Cravings hit at the strangest time. My fellow gophers in cubicle life have come to expect my outbursts to be around food. Wednesday’s out burst was "Peanut butter ice cream with bits of Reese’s cups–doesn’t that sound good." KK, quipped back, "Hey you over there! Don’t get us started." But it had struck so I needed to address the urge.
Having recently moved into a small in-law cottage and spontaneously deciding to make something in my IBK is an ongoing experiment. First I had to recall where the Krups Glacerie had been placed in the overstuffed storage shed, dig around and drag it out, only to learn that the container needed 24 hours to pre-freeze. OK so this would be a 2-day impulse effort. It’s a fine line between craving and obsession and I had just crossed it.
Most of the history of ice cream is checkered with claims by the French and the Italians. But what is known is that the first recorded bowl of ice cream was in China in the Tang Dynasty (AD 618-907). It was made with a combination of horse, water buffalo, cow and goat milks that were heated and allowed to ferment then mixed with flour and camphor. Also in the Middle East there was a drink called, charbet, made with water and fruit. In Japan a type of ice slush was made in the 11th century.
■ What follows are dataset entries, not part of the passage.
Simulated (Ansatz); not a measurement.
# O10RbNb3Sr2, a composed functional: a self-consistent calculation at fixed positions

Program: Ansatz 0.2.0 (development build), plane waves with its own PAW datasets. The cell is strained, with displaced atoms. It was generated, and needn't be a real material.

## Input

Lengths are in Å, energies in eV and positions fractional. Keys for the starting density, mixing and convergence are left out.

Needless to say there are many languages of ice cream. Sorbet and sherbet differ in that the latter contains milk and the former does not and relies heavily on the quality and natural sugars of the fruit. Ice milks contain no cream. Hmmm, skip that shall we? And then we arrive at Philadelphia style ice-cream which is yielded from uncooked cream and sugar. But for me, during summer there is no substitute for the true blue variety–rich, full fat. So in selecting the ingredients it was going to be necessary to include heavy cream, full fat milk and high-quality eggs. The recipe that I was envisioning had to have that rich full mouth taste with a smooth as silk taste. My recipe would be a French style ice cream with a cooked custard base. Interestingly in a piece over at Slate ice cream can’t legally be labeled "ice cream" in France until it contains eight egg yolks per quart.
Homemade ice cream requires you to pay attention and to exhibit some patience. If carefully followed the results will be rewardingly indulgent and heavenly ice cream. This particularly recipe is no exception. And now that my craving has been satitatied who wants some ice cream?